These chocolate-stuffed pretzel crescents are the ultimate after school treat. They come together in less than 10 minutes and are quickly poached in a baking soda bath before baking – giving them that brown, shiny crust and pretzel-like flavor.
RECIPE: Chocolate-Stuffed Pretzel Crescents (adapted from Pillsbury)
8 cups cold water
1/2 cup baking soda
1 package refrigerated crescent rolls
1/2 cup mini chocolate chips
1 egg beaten with 1 tablespoon water
sesame seeds and kosher salt, for sprinkling
Pre-heat oven to 400; line a baking sheet with parchment paper. Combine the water and baking soda in a pot and bring to a boil. Unroll and separate the dough into 8 triangles and place on your baking sheet. Place about a teaspoon of chocolate chips on the short end of each triangle and roll up, pinching the sides as you go to seal.

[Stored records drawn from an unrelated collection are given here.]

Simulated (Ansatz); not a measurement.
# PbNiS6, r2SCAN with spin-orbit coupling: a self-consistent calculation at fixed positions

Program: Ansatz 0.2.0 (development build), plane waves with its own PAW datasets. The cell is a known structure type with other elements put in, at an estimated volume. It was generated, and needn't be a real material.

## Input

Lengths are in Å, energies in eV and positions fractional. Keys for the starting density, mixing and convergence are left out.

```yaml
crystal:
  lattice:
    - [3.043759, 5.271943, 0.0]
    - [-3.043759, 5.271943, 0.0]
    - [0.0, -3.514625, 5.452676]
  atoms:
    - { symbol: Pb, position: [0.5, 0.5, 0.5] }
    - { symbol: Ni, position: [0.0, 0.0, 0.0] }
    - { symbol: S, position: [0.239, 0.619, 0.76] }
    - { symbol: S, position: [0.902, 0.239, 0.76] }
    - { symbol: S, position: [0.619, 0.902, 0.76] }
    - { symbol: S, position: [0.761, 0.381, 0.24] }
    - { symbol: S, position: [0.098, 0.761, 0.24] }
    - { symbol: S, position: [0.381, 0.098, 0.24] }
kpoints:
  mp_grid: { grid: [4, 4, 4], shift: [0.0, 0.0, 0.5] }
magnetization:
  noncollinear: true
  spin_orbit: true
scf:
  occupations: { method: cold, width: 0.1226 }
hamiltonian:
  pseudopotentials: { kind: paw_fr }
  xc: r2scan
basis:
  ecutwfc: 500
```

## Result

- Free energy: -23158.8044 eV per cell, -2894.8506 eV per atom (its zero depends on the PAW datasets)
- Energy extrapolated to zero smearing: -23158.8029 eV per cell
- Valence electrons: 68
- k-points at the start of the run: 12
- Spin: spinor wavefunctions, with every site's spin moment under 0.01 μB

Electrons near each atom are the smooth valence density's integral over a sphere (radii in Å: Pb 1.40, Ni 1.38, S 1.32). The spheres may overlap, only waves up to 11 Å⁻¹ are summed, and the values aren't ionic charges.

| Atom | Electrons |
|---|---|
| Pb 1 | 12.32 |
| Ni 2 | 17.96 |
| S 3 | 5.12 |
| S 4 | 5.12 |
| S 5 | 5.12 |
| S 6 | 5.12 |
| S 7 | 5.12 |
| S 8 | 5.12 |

Add pretzels – one at a time – to the boiling water for 5 seconds. Remove with a slotted spoon, drain well and return to your baking sheet. Brush the tops with the beaten egg and sprinkle with some sesame seeds and kosher salt.
Bake for 13-15 minutes or till deep golden brown. Transfer to a wire rack and serve warm or at room temperature.